Tuesday, February 15, 2011

Mementos and Authenticity

My object is a large silk scarf from Singapore. It has a traditional Batik pattern on it. I got it at the airport the last time I was leaving Singapore, along with other souvenirs for friends. The pattern is specifically from the uniform Singapore Airlines flight attendants wear, called a sarong kebaya made up of a tight-fitting long skirt and blouse. Pierre Balmain designed the current ‘Singapore Girl’ uniforms in the 1960s. Both the Singapore Airlines uniform, and the pattern itself have become national symbols. In Singapore many souvenirs are items with this pattern on it in various colours, from aprons to umbrellas and scarves. In this case Singapore Airlines’ corporate branding has become part and parcel of national symbols and mythology. Singapore Airlines flight attendants adhere to a particular stereotype of ‘Asian women’ that has been criticized, and is certainly not representative of Singaporean women. Yet this particular print is recognizable as distinctly Singaporean. This is an instance of national and corporate branding being intertwined.

The Singapore Airlines uniform is defended as being traditional, yet the sarong kebaya is an Indonesian tradition. Singapore itself is a young nation and thus its national symbols and mythologies have been recently constructed, in this case a uniform that was designed for an airline by a French designer.

Rains’ article on Celtic Kitsch explored the process by which the American Irish diaspora engages with an Irish Material culture that is produced for their consumption. The relationship or exchange with Singaporean material culture is somewhat different because its primary consumers are tourists, not Singaporeans living abroad. There isn’t really a unified community or Singaporean diaspora in the way that Irish Americans represent a distinct community. For tourists to Singapore souvenir models of the Merlion, Singapore Airlines uniforms, and magnets about laws against chewing gum are ubiquitous. Together they offer a unified picture of the tourist artefacts Singapore has to offer, and construct the nation beyond its boundaries. They are markers of Singaporean identity produced through capitalist exchange; these objects gain authenticity through movement.
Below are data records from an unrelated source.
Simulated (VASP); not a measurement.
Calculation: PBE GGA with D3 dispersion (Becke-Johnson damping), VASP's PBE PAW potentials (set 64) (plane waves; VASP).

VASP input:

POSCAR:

Rains’ writes “For, while visitors to Ireland are clearly justified in feeling that they do have connections to the local culture which go beyond those of more typical touristic relationships, in most cases they have very few ways of actually marking or demonstrating these connections outside of the typical touristic relations of production and consumption in the form of souvenirs and heritage networks” (56-57). As a diasporic consumer of Singaporean culture I can recognize how kitschy these items are, but when I bring them back to my friends in Canada they’re appreciated as artefacts of an exotic place. In Singapore you wouldn’t be caught dead with a Merlion shirt, or carrying a bag/umbrella/scarf with the Singapore Airlines pattern on it. Especially within certain circles these items would be extremely tacky ways of adhering to constructed patriotism. The very objects that allow tourists to access local culture aren’t really a part of local culture at all. Rains’ article and my relationship with the scarf demonstrate how an objects ability to perform authenticity is contingent upon the space and context it occupies, and travels through.

1 comment:

  1. hey Gillian,

    I wonder as well what the effect on your friends to whom these things serve as a memento of an 'exotic place', in terms of how connected it makes them feel to the, albeit constructed, culture of Singapore? I wonder if Rain's ideas about consumption of kitch in leu of actually being 'of' the place hold water when the kitch is received through a mediator such as yourself, and distinctly as a gift.